When he read the sheet, the younger brother became angry. He said: "But you're my brother." To which the other replied: "Yes, and I want to keep it that way." After the younger man signed the paper, his brother wrote him a check. And the younger brother paid him back in record time. He didn't want that piece of paper hanging over his head.

Of course, there are people in this room who could tell a hundred stories about loaning money to a sibling or an adult child - loans that, to this day, still have never been repaid. Perhaps the loan recipient sees it as a down payment on a future bequest. Perhaps the loan recipient keeps telling her or himself that the note will be repaid. Perhaps deep down inside there is a childish sense of entitlement that the loan giver ought to share the wealth with no strings attached. Nevertheless, the dishonesty of having asked for a loan that the person has made no effort to repay stands as a barrier between the parties. As the wealthy oil man understood, giving a loan to a relative without putting it in writing will end in heartache and hard feelings!

How many other horror stories do you know about the destructive power that money has played in relationships? You do remember that was the occasion for Jesus' parable! A man wanted Jesus to tell his brother to divide his inheritance with him.

How lousy a god has wealth been for you or for someone you know? Or perhaps how has the absence of wealth driven someone you know to desperate measures?

JESUS, PRICELESS TREASURE

Lutheran hymnist Johann Franck wrote a famous chorale by that name. His second stanza reads: "In thine arms I rest me; foes who would molest me cannot reach me here. Though the earth be shaking, every heart be quaking, Jesus calms my fears. Sin and hell in conflict fell with their bitter storms assail me, Jesus will not fail me" (Lutheran Book of Worship #457, tune by Johann Crueger).

Jesus is the antidote to the bitter poison of greed and for the gangrenous wounds inflicted by squabbles over money.

Yet, one church body is spending countless dollars on lawsuits and lawyers trying to wrest control of property from congregations that want to leave the "demonination," I mean, denomination. In the Florida Bahamas Synod of the ELCA, a former LCA congregation voted twice to leave the denomination, but the Synod Council said: "No, not with the property!" In another ELCA Synod, one congregation has voted twice to leave but national headquarters is asking for mission dollars to be returned from the congregation's early years. In several synods and congregations, terrible power games have been played with peoples' lives. And unbelievers read these stories in the news or hear about them at work, and they say: "There's another reason not to be a Christian!"

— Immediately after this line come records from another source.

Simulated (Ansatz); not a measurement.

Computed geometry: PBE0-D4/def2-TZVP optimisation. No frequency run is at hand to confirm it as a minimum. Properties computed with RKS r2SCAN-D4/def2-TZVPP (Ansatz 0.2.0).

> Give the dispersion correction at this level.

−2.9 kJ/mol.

I thank God for my Bishop Leonard Bolick who has said to congregations in this North Carolina synod that if they really want to leave the denomination they can go with the knowledge that they are still sisters and brothers in Christ. No ugly squabbles over money or property! Now that's a Christian leader that the world can respect!

When Jesus is your priceless treasure, you don't need to be anxious over the label that's on the building - especially when you didn't pay for that building!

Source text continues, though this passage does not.